This presentation was recorded at the 2014 CCBS Annual Meeting of the Trustees.
About the presentation:
“An elephant in the room” is understood as something important and omnipresent that the affected people do not acknowledge. Metaphorically speaking, narrative is such an elephant with respect to the community of behavior analysts. Narrative permeates not only mystery stories and other novels: it is salient in newspaper and magazine discussions of social problems; it is part of the standard formula for political speeches and for soliciting money for worthy causes; and, of course, story-telling occupies much of ordinary conversation. Nevertheless, behavior analysts have had little to say about narrative, perhaps because its salient characteristics are mainly structural, whereas behavior analysis addresses mainly the functions of verbal behavior. In addition, the role of the individual listener’s behavior is crucial, and behavior analysts have tended to homogenize the listener’s role as that of “audience” or “verbal community.”
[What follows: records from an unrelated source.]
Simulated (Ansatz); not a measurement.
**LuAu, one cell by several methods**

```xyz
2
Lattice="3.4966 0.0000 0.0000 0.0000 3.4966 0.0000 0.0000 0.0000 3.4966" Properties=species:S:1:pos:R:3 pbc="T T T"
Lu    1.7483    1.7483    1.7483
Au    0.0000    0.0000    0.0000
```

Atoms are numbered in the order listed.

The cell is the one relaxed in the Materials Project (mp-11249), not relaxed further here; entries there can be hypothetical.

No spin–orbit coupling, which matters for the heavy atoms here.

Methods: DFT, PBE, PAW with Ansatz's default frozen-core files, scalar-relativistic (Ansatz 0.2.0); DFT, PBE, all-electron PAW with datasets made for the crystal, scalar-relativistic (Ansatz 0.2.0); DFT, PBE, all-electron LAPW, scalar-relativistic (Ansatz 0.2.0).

Despite these limitations, behavior analysis has delineated a few phenomena that appear to be relevant: joint attention and the discrimination and functions involved in imitation, equivalence classes and relational frames are a few. Reinforcement often resides in the completion of patterns, or in the answering of questions that may be supplied only implicitly. In addition, a key principle that sustains the engagement of reader or listener involves establishing stimuli and reinforcement contingencies that are operative on multiple, overlapping time scales.